Harry Potter and the Sorcerer’s Stone opens here today on 20 screens at six theaters, a record number of screens for the Birmingham market.
It’s showing on four screens each at the Summit, Trussville and Wildwood theaters, three each at the Carmike and Festival and two at the Brook Highland.
By our best calculations, the previous record-holder here was Star Wars: Episode I The Phantom Menace, which opened on 16 screens at five theaters in 1999.
Nationwide, Harry Potter is supposed to open on as many as 5,000 screens.
Director Chris Columbus, best known for Mrs. Doubtfire and the first two Home Alone movies, says he knew better than to mess around with J.K. Rowling’s much-beloved novel when he agreed to adapt Harry Potter for the screen.
The audience, he says, wouldn’t stand for it.
“I’d heard these horrendous and actually quite amusing stories about how certain directors had wanted to adapt the book like changing the locale to a Hollywood high school or turning Harry, Ron and Hermione into American students or making the entire film a computer-animated picture,” Columbus says in the movie’s press notes.
“I was stunned by some of these notions. I mean, it all feels painfully obvious to me. There’s a reason why millions of children and adults have fallen in love with the Harry Potter books. To destroy the basic foundation of this world and these characters would alienate our audience.”
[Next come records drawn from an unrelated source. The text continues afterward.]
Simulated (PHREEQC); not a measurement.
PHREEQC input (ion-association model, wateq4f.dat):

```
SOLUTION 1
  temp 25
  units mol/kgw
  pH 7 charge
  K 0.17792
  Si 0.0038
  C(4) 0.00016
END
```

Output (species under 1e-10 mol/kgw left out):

Richard Harris, the legendary British actor who plays the wise, old Professor Dumbledore, almost didn’t take the part until he got a threatening phone call from none other than his 11-year-old granddaughter Ellie.
“Ellie telephoned me and said, quite simply, `Papa, if you don’t play Dumbledore, I will never speak to you again,’” Harris recalls. “So I didn’t have much choice in the matter.”
Pay close attention to that scene at the Gringotts Bank.
That’s Verne Troyer best known as Mini-Me from Austin Powers: The Spy Who Shagged Me playing the goblin bank teller Griphook.
Daniel Radcliffe, meet Anne Robinson.
Writing in the Sunday Telegraph following the London premiere of Harry Potter, 9-year-old guest critic Jessica Hatrick called the picture “the best movie I have ever seen.”
But she wasn’t quite so kind to the movie’s young star, the British actor Radcliffe.
“He’s a good actor,” Jessica wrote, “but he looks like the woman on The Weakest Link, which is a bit off-putting.”
Before casting Radcliffe, Columbus calculates he auditioned more than 2,000 potential Harry Potters.
The answer, though, was sitting on a shelf in his office a video copy of the TV movie David Copperfield, in which Radcliffe played the younger Copperfield.
“I picked up the video box,” Columbus says, “pointed to Dan’s face and said, `This is who I want. This is Harry Potter.’”
Then, by coincidence, Columbus and producer David Heyman ran into Alan Radcliffe, an agent whom Heyman knows, at the theater. Sitting with Radcliffe and his wife, Marcia, was their son, Daniel.
Call it fate.
“Lightning struck and the skies opened,” Heyman recalls. “All through the second half of the play, I couldn’t concentrate.”
One person who wasn’t so wild about a Harry movie was the boy wonder himself, the precocious Haley Joel Osment of The Sixth Sense.
“Harry Potter is 70 percent imagination,” Osment said in an interview last fall. “When the movie comes out, it’s going to be such a stereotype for kids. They think of Harry Potter, they’re going to think of what is portrayed on screen.”
And contrary to rumor, Osment also denied he was ever in the running to play Harry.
“I never wanted to do Harry Potter,” he said. “I thought it should have stayed as a book.”